Card from King Charles as Shirley turns 100
Shirley Brangman says it is a beautiful thing to turn 100, especially when you feel as good as she does.
She celebrated a century of living on February 1 and, other than being wheelchair-bound, is in good health.
“I have been thoroughly blessed by living this long, and feeling the way I do,” she said. “I really do feel good.”
Family and friends joined her at the Sylvia Richardson Care Facility in St George’s on her big day. Many people brought gifts in purple, her favourite colour. One person even brought violet candies.
Her daughter, Belinda Tartaglia, surprised her with a birthday card signed by King Charles and Camilla, the Queen Consort.
People who turn 100 in England are automatically entitled to a birthday card from King Charles, but British subjects overseas must apply for it exactly five weeks before the birthday.
Government House put Ms Tartaglia in touch with Buckingham Palace and she was able to submit her request.
“I was excited to get that,” said Ms Brangman, whose work always kept her away from the wellwishers who lined the streets whenever the royals visited.
The single mother held down several jobs to support Ms Tartaglia and her sister, Beunice Crockwell, who died in 2019. She was a hostess at the Royal Hamilton Dinghy Club, a waitress at the Spot Restaurant and a receptionist in optician Michael Keyes's office.
“I worked as a receptionist for Dunkley & Pioneer Dairies in the ice cream factory for 22 years,” she said.
One day she was walking around Hamilton on her lunch break when a friend suggested she go into H. A. & E. Smith department store and talk to the company president Sir Henry Vesey, who was looking to hire.
“I knew him because he used to come in and get his ice cream and milk at Dunkley’s,” she said.
“I worked as a cashier in the ladies’ department for 16 years.”
She never imagined one day turning 100. She recalls how she once thought of 50 and 60 as “old”.
Her son-in-law, John Tartaglia, teases her that she is “100 but not out”.
“I played cricket a little bit when I was little, but that was not my game,” she said. “I used to like to go to cricket matches to watch.”
Most of the draw came from the socialising.
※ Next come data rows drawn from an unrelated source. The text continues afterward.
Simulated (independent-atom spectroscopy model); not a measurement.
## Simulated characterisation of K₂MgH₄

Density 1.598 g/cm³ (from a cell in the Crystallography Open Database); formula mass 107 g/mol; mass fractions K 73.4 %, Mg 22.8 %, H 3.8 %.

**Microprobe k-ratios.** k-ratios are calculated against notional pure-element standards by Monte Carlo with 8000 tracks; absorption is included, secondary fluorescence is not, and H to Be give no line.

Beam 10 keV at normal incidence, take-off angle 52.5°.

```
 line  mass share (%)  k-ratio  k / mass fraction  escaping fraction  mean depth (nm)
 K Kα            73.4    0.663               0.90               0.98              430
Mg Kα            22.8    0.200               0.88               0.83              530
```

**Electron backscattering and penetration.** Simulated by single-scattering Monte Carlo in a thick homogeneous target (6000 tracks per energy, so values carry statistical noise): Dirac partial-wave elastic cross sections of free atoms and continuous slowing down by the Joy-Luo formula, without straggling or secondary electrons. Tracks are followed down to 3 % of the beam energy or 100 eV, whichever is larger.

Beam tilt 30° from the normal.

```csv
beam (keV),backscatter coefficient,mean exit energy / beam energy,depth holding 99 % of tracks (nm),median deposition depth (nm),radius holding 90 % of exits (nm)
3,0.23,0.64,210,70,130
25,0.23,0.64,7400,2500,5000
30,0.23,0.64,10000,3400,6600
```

“I loved to party and dance, and just enjoy life and be happy,” she said.
Dancing has been one of her passions; she did it well into her eighties.
In her younger days she often did ballroom dancing in hotels, sometimes winning competitions.
“I used to dance every night besides Sunday,” she said. “I am only too sorry that my legs are not strong enough to dance any more. When they have socials here I am not able to get up out of the wheelchair but I enjoy myself. I really do.”
She attributes her long life to “eating right and thinking right”.
She has a strong religious faith.
“The secret is believing in the Almighty,” she said. “Also, coming along as a child, I never had anything out of a can. Everything we ate was fresh. I think that made a big difference.”
She went to live at Sylvia Richardson in 2019, intending to stay only a month.
“I loved the people and the company, so I decided to stay,” she said.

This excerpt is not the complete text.